Saturday, January 29, 2011

Day Four- Something You have to forgive someone for


Just one thing? Fuck. 


Anyone who's been reading my blog knows the basic story  tragedy that is Shamus & I.  If you are new here,  I urge you to start at the beginning.  I couldn't make this shit up if I tried. 


Dear Shamus, 

You have done it again.  You have managed to take the light out of my eyes, that you yourself put there to begin with.  You have manage to take the air out of my lungs that you so often breathed life into.  And as for my spirt, if you see it, I'd like that back.  I have never been a believer of returning gifts bought in good times with good intentions, but I feel like my soul is quite a lot to carry around with you , and I'm sure your wife won't want it laying around your house anyway.  

You sir, have crushed me.  In a way that is indescribable and unimaginable.  You are a liar and thief.  How dare you barge into my life with assumptions and less than honorable intentions? How dare you take away the very best years of my life & poison them with hope & disguised affections? You clearly do not possess the ability to decipher right from wrong.  You are a cunning linguist, with your deceitful words that flow freely from your lips as easy as a breath.   

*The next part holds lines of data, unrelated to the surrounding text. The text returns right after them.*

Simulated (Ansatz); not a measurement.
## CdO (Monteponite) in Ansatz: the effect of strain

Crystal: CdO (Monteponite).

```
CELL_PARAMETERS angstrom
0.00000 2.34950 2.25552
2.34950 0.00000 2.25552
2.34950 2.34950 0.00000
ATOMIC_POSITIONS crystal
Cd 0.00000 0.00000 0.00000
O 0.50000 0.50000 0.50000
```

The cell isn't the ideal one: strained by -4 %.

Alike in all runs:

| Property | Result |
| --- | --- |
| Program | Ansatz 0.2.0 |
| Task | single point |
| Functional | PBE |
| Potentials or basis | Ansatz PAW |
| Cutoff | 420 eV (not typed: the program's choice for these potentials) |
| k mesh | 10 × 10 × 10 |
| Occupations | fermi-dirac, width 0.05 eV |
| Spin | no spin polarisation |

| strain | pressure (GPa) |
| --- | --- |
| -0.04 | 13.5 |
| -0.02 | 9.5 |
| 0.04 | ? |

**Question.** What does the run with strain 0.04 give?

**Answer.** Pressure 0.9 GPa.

How could you look so deeply into my eyes and do the same for another?  My Oh My, what an eventful life you lead!  How tiresome it must be living two lives, having two women to provide you with every waking need, having two people to make feel special and loved, two to say goodnight & good morning to, two to give attention to, two to allow you to walk all over them on your high horse.  My once feeling of pure selflessness that you possessed has turned to pure selfishness.  You are nothing you said you were. 

 I suppose I should take some blame here as well… I put you up on that pedestal…. I made you to be a respectable man.  A man who cared.  You never gave a shit about me.  Ten years I loved you. Willingly & completely.  And now, you had one chance.  The one chance I have been waiting for for ten years.  You could have come clean.  Everything was out. Our dirty laundry was there for everyone to see and you had a chance to claim me.  To make this right.

  The chance to be a MAN.  

instead.......& You LIED. 

You lied to your boss. You lied to your wife. You lied to your friends, who know the truth by the way, so now you look really fuckin stupid.  What I find even more disturbing is the fact that you told your brother the truth & involved him in this disaster that we have created.  You asked him to break the law. Now seeing as how you are BOTH officers, I thought it was safe to assume that you knew better than to send him to your house and have him steal the letter addressed to your wife.  I don't blame you.  I was panicking too.  But, I wish she had gotten that letter.  She deserves that letter.  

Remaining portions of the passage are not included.